For further information, see http://www.clips.ua.ac.be/conll2003/ner/.
Do not download and build the data set from the above URL. It does not include the text.
3.2.2 Training the MaxEnt model
To train the MaxEnt model (i.e. estimate ! in equations above), caluclate features for each token, including one or more tag history features, and use standard MaxEnt / logistic regression training to learn the association between each token’s features and its class. That is, tokens and their context here take the place of documents and their content in Assignment 2.
3.3.1 Other Features
You should explore some other possible features for NER. For example, you might consider a few of the following questions:
• how could you capture the fact that words can be capitalized to be names but also due to other conventions (e.g. start of a sentence, month names, etc.)?
• how could you handle infrequent words?
• how could you incorporate external lists of common locations or common person names?
• how could you capture common word types (e.g. how capitalisation and punctuation appear) in a general way?
• how could you capture inflection and derivational morphemes?
• how could you model sentence-level information?
Hint: Lectures on sequence tagging and named entity recognition contain larger list of example NER features.
Another challenging alternative would be to make your system handle a two word Viterbi history, rather than just the previous word.
3.4 Precision, Recall and F-score for Phrases
Precision, Recall and F-score are a family of metrics for measuring a gold standard set of results against a predicted set of results. But the set in NER is a set of phrases or mentions extracted, not merely token classifications.
Thus, calculating P, R and F for NER is not the same as just calculating the P, R and F of each token classification decision. For NER we take sets of (start offset, end offset, entity type) triples for each entity mention (by interpreting the IOB notation), and compare the sets between the predicted and gold standard annotations. (Token- wise performance would consider the set of (offset, class) pairs, but we’re not interested in that.)
For example, overall precision is the number of entity mentions (i.e. phrases) with start, end and type matched between predicted and gold annotations divided by the number of entity mentions predicted.
Along with the data set, we have provided the conlleval perl script for scoring your predicted tag sequences against the gold standard. This script expects data on stdin in the format described above. The second-to-last column should contain the gold standard NER tag and the last column should contain your predicted NER tag.
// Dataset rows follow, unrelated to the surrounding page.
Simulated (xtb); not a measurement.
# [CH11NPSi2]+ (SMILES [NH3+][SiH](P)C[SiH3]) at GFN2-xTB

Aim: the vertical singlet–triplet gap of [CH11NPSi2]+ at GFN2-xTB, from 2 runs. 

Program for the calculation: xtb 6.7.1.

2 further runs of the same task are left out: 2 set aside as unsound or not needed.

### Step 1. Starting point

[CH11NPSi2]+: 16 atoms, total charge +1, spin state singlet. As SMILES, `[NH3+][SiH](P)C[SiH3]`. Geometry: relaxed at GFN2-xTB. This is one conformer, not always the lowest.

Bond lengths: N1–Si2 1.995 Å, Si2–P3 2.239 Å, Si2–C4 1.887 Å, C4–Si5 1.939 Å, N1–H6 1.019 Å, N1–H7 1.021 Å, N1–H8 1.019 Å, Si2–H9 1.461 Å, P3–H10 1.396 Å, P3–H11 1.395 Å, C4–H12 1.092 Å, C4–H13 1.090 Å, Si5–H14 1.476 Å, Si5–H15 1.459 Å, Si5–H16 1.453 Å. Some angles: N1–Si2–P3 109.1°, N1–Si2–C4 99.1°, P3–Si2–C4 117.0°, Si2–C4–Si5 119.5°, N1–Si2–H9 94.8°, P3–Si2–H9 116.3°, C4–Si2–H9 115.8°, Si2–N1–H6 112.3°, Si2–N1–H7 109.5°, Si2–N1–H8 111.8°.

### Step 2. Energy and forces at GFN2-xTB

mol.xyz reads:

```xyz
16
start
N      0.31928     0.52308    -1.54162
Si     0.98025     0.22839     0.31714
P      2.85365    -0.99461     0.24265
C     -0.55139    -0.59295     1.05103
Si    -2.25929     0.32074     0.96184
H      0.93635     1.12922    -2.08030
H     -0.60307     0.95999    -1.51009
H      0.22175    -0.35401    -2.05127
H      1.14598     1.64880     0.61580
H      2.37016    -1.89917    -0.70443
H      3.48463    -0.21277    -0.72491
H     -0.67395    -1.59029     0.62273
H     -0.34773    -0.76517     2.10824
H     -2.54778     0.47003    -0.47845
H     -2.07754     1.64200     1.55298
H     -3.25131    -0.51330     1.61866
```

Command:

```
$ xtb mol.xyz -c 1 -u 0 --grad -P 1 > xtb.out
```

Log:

3.5 Option I: Implementation
The assessment for Option I is about how well you can:
• implement Viterbi on top of probablistic MaxEnt predictions;
• implement and clearly/concisely describe basic features;
• implement and clearly/concisely describe additional features;
• devise and clearly/concisely describe sound experiments;
• devise and clearly/concisely describe insightful error analysis.
The assessment is not about the quality of your code. However, your code may be consulted to verify that it is original and consistent with your report.
3.5.1 Implementation
You are free to use a programming language of your choice to implement the assignment. You may use any implementation of logistic regression / maximum entropy with citation.
3.5.2 Report
The report should describe which features you included, and identify which types of features were most important for your classifier’s accuracy. It should also characterise the kinds of errors the system made.
The report should not focus on your implementation of the Viterbi algorithm.
Features:
• What features does your tagger implement?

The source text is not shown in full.